Ethiopia service trip reflections: Bergren enjoys serving on day 2

This week, Wildcat student-athletes are one the second of two UK Athletics service trips to Ethiopia. Over the coming days, they will take turns sharing their experiences in a series of Cat Scratches blog entries. Please note that these posts are the student-athletes' personal reactions and the views expressed do not necessarily reflect those of the University of Kentucky or UK Athletics. Today, Morgan Bergren writes about a day in Debre Zeyit.

Morgan Bergren (volleyball)


This morning, breakfast was at 7:30. I didn't get a great night sleep, so it was hard to wake up. At around 9, we took the bus to Debre Zeyit, where we met up with Samy and his two daughters, Abby and Becky. We played with them for a little bit at their house, then loaded the bus to do some work.
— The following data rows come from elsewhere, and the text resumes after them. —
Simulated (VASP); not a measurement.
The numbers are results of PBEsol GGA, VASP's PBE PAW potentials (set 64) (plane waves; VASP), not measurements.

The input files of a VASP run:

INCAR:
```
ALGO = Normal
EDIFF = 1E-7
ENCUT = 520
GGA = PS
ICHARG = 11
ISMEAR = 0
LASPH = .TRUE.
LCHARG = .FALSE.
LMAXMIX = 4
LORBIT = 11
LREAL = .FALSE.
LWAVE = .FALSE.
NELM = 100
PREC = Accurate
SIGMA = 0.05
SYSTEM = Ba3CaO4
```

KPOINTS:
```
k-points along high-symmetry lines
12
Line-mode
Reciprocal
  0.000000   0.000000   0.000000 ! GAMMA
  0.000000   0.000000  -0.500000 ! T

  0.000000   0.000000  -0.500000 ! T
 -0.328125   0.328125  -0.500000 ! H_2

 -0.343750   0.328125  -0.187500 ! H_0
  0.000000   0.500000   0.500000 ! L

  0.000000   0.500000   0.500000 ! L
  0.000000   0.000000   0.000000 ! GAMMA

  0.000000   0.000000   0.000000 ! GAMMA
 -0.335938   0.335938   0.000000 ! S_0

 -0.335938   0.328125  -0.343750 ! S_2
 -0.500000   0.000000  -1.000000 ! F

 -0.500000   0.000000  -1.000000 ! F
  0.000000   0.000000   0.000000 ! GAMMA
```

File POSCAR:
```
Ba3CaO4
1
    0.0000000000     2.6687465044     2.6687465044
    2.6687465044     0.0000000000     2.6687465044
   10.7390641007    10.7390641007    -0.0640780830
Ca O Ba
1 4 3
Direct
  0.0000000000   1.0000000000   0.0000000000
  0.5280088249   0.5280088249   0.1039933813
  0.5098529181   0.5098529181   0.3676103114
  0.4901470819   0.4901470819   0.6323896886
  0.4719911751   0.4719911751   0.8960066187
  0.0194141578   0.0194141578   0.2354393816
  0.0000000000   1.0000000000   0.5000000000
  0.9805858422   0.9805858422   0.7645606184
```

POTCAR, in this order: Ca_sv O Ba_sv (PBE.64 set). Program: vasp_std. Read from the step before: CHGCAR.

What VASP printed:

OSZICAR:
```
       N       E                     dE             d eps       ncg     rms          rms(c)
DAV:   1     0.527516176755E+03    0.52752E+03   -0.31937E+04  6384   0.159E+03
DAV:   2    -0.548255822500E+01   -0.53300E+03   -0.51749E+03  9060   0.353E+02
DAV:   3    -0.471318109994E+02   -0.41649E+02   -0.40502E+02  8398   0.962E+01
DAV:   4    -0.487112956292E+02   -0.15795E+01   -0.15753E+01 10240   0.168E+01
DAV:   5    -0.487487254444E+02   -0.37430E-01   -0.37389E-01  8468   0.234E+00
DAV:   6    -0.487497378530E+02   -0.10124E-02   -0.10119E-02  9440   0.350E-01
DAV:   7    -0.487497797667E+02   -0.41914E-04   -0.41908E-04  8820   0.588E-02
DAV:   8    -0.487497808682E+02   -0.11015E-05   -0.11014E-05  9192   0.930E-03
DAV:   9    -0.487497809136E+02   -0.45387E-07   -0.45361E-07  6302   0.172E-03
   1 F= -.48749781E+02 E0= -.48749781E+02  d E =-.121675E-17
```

When we got to the first house, we were asked to split into two groups. The group that stayed was going to be repairing/building a house and painting. The other group, the one I was in, was going to deliver food and supplies to widows. But first we made a quick stop to get some coffee. It was delicious, but so strong. It made me super jittery. The first two women we visited were amazing. Mark, one of our hosts, had leftover money from buying them food supplies, so there was enough money to pay two guys to repair the mud walls that had cracked and fallen off their home. Seeing that was unbelievable. One guy mixed the mud with straw, and stomped on it with his feet, then took handfuls to the guy on the ladder, and he patched it onto the house.

I really only saw and talked to one of the ladies who lived there. She was the sweetest woman. She was older, and her daughter had died, so she was taking care of her grandson. She was so grateful for us and for God, and cried and blessed us and invited us into her home. Mark had an amazing talk with her. When we got back on the bus, I had forgotten to leave shirts with her, so I had Ale (Walker) run them to her. She bowed at her feet and was so grateful. It was an amazing sight.

From there we went to a community center where we met at least 30 shoe-shining boys. Samy works very closely and has built a connection with these boys and men and we presented them with new shoe-shining supplies. But of course, before we could even present them with their gifts, we had to do introductions of everyone, have a prayer in both English and their Ethiopian language, and explain the importance of these relationships. Ethiopian people care more about relationships than they do time. If you are an hour late to something, it doesn't matter, because it meant you got to have a meaningful conversation with someone. So there is always a lot of talking before we get down to the meat of things.

After we gave them all their bag of goodies, we shared a typical Ethiopian meal with them, although our group did not eat it. When we were finished there, we made our way back to Samy's house and waited for pizza to arrive. While we waited we played soccer, volleyball, played with the girls, sat and talked, ate some fresh mango and banana, and had a great time. The pizza was enough to give us energy for our upcoming soccer game. We drove to the stadium, and played a friendly game of soccer with an actual Addis team. I was given the opportunity to be our team's goalie, since as a volleyball player I'm better with my hands than I am my feet. The last time I played soccer was when I was 5, and I never played goalie.

Needless to say I was a little lost at first, but eventually got the hang of it. Our team was a mix of us Americans and some of the Ethiopian people that were joining us on our trip. Sadly, we lost due to my lack of skill as a goalie. I had two pretty big saves in the beginning, and it was pretty much downhill from there. They scored three straight on me, and I subbed myself out.

After the game, however, I made my way into the volleyball match that was being played. I was able to play a game that I actually knew, but was still very foreign to me. They did not play positions, did not rotate and did not speak my language. I definitely did my best, but I'm sure they thought I was terrible. I still had a blast though.

At the very end of all of the sporting events, we went back out to the soccer field to present the other two teams with the soccer balls we brought and some t-shirts. Of course, however, it was not short and sweet. A lot of speaking from Samy, many more introductions of all of the American people and a few prayers. We finally got to present them with the gifts, and left the great city of Debre Zeyit.

We had made it most of the way back, when something a little unnerving happened... Thanks to President Obama visiting the country in just a few days, the security detail of Ethiopia is on high alert. All of the military personal line the streets and corners, and most are armed with AK-47s. So on our way back the entire street was backed up with traffic and we couldn't figure out what was going on. Finally the military approached our bus and asked us to get out so they could search us. They patted us down one by one as we came off of the bus. They were super nice and friendly, and we had nothing to be afraid of, but it still got my adrenaline going a little bit. We ended the night with a nice group meal after our showers. The end of day two!